Create a terminology mapper from a task configuration object.

This factory method resolves the configured translator, retriever, selector, and reranker from their registries and initializes a TerminologyMapper with the remaining task parameters.

Parameters:

Name	Type	Description	Default
`task_config`	`TerminologyMappingTask`	Structured task configuration describing the mapping pipeline and runtime settings.	required

Returns:

Type	Description
`TerminologyMapper`	A configured `TerminologyMapper` instance.

Source code in aatm\terminology_mapper.py

@classmethod
def from_task_config(
    cls, task_config: TerminologyMappingTask
) -> "TerminologyMapper":
    """Create a terminology mapper from a task configuration object.

    This factory method resolves the configured translator, retriever,
    selector, and reranker from their registries and initializes a
    ``TerminologyMapper`` with the remaining task parameters.

    Args:
        task_config: Structured task configuration describing the mapping
            pipeline and runtime settings.

    Returns:
        A configured ``TerminologyMapper`` instance.
    """
    translator = (
        load_translator(task_config.translator_id)
        if task_config.translator_id
        else None
    )

    retriever = (
        load_retriever(task_config.retriever_id)
        if task_config.retriever_id
        else None
    )

    selector = (
        load_selector(task_config.selector_id) if task_config.selector_id else None
    )

    reranker = (
        load_reranker(task_config.reranker_id) if task_config.reranker_id else None
    )

    return cls(
        translator=translator,
        retriever=retriever,
        selector=selector,
        reranker=reranker,
        batch_size=task_config.batch_size,
        rate_limit=task_config.rate_limit,
        input_file=task_config.input_file,
        output_dir=task_config.output_dir,
        column_mapping=task_config.column_mapping,
        limit_to=task_config.limit_to,
    )

`map(expressions=None, file_path=None, limit_to=None, output_dir=None, return_as='df', save_to_disk=True)`

Map source concepts from a file to standardized concepts.

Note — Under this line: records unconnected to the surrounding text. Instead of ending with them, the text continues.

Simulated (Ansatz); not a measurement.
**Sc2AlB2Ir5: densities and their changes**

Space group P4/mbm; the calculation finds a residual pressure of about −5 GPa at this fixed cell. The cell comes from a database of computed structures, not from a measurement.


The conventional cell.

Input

This method loads source concepts from a supported input file or from a list of strings or SourceConcept objects, processes them in batches through the pipeline, and returns the mapped results as a DataFrame. The resulting mappings are also written to a CSV file in the output directory.

Parameters:

Name	Type	Description	Default
`expressions`	`Optional[List[str \| SourceConcept]]`	Optional list of expressions to map. Expects a list of strings or SourceConcept objects.	`None`
`file_path`	`str \| Path`	Optional path to the source concept file. If not provided, the mapper's configured input file is used.	`None`
`limit_to`	`int`	Optional maximum number of rows to process from the source file.	`None`
`output_dir`	`str \| Path`	Optional output directory override for this mapping operation.	`None`
`return_as`	`Literal['df', 'mapped_source_concepts']`	Return type. Options: "df" or "mapped_source_concepts".	`'df'`
`save_to_disk`	`bool`	Whether to save the results to disk.	`True`

Returns:

Type	Description
`DataFrame`	A pandas DataFrame containing the mapped source concepts.

Raises:

Type	Description
`ValueError`	If no file path is available or the file type is not supported.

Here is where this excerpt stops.